A World Without America’s Deep Pockets, Written by Gimba Kakanda

If you think the United States government was throwing around those billions in aid for nothing, it’s only because you don’t understand how it has managed to remain a superpower since the Second World War. Those billions of dollars dispensed year in, year out have secured what is arguably the most enduring soft power in human history.

Nations give aid because they can’t win the world over through guns and mortar alone. They do so by assuring all-weather partnerships and offering economically uncertain nations a lifeline to bounce back—neutralising adversaries in the process.

While hard power allowed the US to tame Soviet aggression through the doctrine of mutually assured destruction during the Cold War, Washington’s success was driven largely outside the battlefield. From the Marshall Plan of 1948—which signalled to European powers that a new world order was prepared to spoon-feed them—to the US leadership of the Bretton Woods institutions, Washington has never faltered in understanding that generosity is its own form of power.
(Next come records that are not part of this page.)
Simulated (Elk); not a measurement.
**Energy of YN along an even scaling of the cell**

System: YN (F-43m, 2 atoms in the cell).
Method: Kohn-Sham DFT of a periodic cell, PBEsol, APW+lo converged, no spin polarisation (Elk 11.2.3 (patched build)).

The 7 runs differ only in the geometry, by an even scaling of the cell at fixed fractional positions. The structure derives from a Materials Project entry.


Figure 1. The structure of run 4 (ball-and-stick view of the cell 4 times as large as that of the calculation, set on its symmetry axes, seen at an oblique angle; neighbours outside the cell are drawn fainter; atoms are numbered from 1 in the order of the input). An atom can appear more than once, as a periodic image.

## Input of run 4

The aid the US dispenses around the world is not the unconditional charity it may seem. It has bought the country friends and allies, and even a modest understanding of the chaos and uncertainties of the international system would make one realise that these strategic friendships have saved America a great deal in protecting its interests and presence worldwide.

From Hollywood to the Voice of America, the US has marketed itself as the cradle of civilisation, welcoming the best talents and minds—including dissidents fleeing rival nations and economic migrants from places with less opportunities. This may have cost the average American a fortune, but do you realise the implications, for United States, of a world where they lack soft power? A world where even the symbolic siting of the United Nations in an American city is opposed, as renegade leaders like Muammar Gaddafi once attempted? It would be a world far costlier for the everyday American if Washington still intends to be a superpower.

The portrait of American benevolence has been sustained through programmes like USAID. And in case you don’t know, every nation it saves from economic collapse is one less threat to America. This strategy has helped Washington remain relevant and dominant by ensuring its values—democracy, free markets, and human rights—function as the constitution of the world.

The decline of American hegemony, which has kept international relations theorists busy, may well be the shock that President Donald Trump was preparing for—a world where the American comes first, as though that hasn’t always been the case. Whether the policy of isolationism will favour America is a question for experts and history to determine. But then again, we’ve seen the outcome of Brexit. Whatever the case, every nation must brace for impact and look inward for stability.